Good but not all that needed
Santa Fe Listener | 07/10/1999
(4 out of 5 stars)
"With a market already overladen with Mozart Piano Concerti, any new arrival had best offer something extraordinarily novel. After her fairly recent smash-bang performance of Rachmaninoff's Third, Martha Argerich would hardly be expected to negotiate the delicate balances demanded by Mozart. Her latest Teldec offering of Mozart's (4509 98407-2) with co-pianist Alexandre Rabinovich and the Wurtembergisches Kammerorchester Heilbronn under Jorg Faerber gives us some splendid playing here, some interesting sounds there, but I cannot see this replacing some of the older recordings of these same pieces. On the other hand, if one does not already have these pieces in the collection, then by all means give this one a chance. I think you will especially like the No. 10 in E flat for two pianos and orchestra."

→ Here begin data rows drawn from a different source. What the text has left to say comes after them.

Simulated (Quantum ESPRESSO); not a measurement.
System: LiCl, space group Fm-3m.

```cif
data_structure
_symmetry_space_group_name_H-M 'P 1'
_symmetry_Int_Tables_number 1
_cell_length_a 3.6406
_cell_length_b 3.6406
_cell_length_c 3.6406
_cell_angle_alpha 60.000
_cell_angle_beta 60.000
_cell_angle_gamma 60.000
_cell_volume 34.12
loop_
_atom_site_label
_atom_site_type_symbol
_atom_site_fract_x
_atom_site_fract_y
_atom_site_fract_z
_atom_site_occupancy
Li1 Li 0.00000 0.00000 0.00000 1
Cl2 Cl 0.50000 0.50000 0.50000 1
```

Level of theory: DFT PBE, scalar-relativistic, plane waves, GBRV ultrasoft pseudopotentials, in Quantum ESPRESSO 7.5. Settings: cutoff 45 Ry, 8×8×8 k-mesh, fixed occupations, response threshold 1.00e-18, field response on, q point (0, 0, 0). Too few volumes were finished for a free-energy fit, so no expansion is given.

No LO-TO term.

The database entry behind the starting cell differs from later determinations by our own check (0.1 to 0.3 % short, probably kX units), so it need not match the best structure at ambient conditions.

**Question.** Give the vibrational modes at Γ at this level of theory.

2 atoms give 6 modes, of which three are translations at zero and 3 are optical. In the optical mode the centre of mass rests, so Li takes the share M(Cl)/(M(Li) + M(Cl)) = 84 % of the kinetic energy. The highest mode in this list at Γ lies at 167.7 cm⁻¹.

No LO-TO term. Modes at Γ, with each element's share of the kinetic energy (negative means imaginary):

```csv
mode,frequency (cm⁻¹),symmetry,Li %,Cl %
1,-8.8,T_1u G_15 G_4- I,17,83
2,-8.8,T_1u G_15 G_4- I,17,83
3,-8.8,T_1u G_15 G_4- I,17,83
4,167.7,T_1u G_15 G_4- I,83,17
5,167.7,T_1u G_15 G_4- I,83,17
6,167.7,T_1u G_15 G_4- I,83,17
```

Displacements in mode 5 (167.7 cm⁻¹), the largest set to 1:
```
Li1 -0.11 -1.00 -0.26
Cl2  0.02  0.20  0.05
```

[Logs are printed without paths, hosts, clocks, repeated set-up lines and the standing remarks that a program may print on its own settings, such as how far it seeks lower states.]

"When one listens to Argerich, one must expect the extraordinary. Not for her is the run of the mill performance which conventional wisdom associates with the "correct" style. She is here to offer gems of ideas of how a composer's work can be intepreted. Her rendition of the D minor Concerto is classic Argerich. Her tone colour (eg.with brlliant use of the una corda), "fantasique" use of rubato and how she makes the music soar make one realise how exciting Mozart music can be. I would rank her D minor rendition with Clara Haskil's (listen to how she ends her cadenza in the 1st movt; the almost unbearable tension and well-gradated crescendo; ditto for Haskil). Different in their own ways, but similar in how they each imprint their individualism in the work. My only problem was with the 1st movt of the F maj. The approach is affected, and I cannot quite understand some of the things she does (eg. tempo rubato at some points) which seem to be idiosyncracies. Her approach seems to be too robust for something so dainty. I would go for Alicia De Larocha's 1st movt for her transparency and simplicity. But Argerich's 2nd movt and 3rd are classic, esp her statement of the 1st subject of the 3rd movt after the first "small" cadenza: the deliberateness in which she reiterates the theme after that, seems almost as if she has not got over her musing in the cadenza. Strongly recommended for students and music lover who want something that goes beyond the jaded renditions of Mozart, and of course for Argerich fans, which I count myself as one."
Splendid No. 20
Dingbats | U.S.A. | 12/22/2005
(4 out of 5 stars)
"Argerich offers a refreshing take on Mozart's D Minor Concerto, one of the composer's most famous among his 27 in this genre. Her articulation is incisive, and the unfolding of the drama free of sentimentality. For those who cannot associate Argerich with Mozart, I would just say that you owe it to yourself to give this CD a try. Some "canon" interpreters can go to the extreme in sculpting the beauty of Mozart so pure and ethereal as to rob away the wider range of emotions embodied in his music; this D Minor Concerto is a good example.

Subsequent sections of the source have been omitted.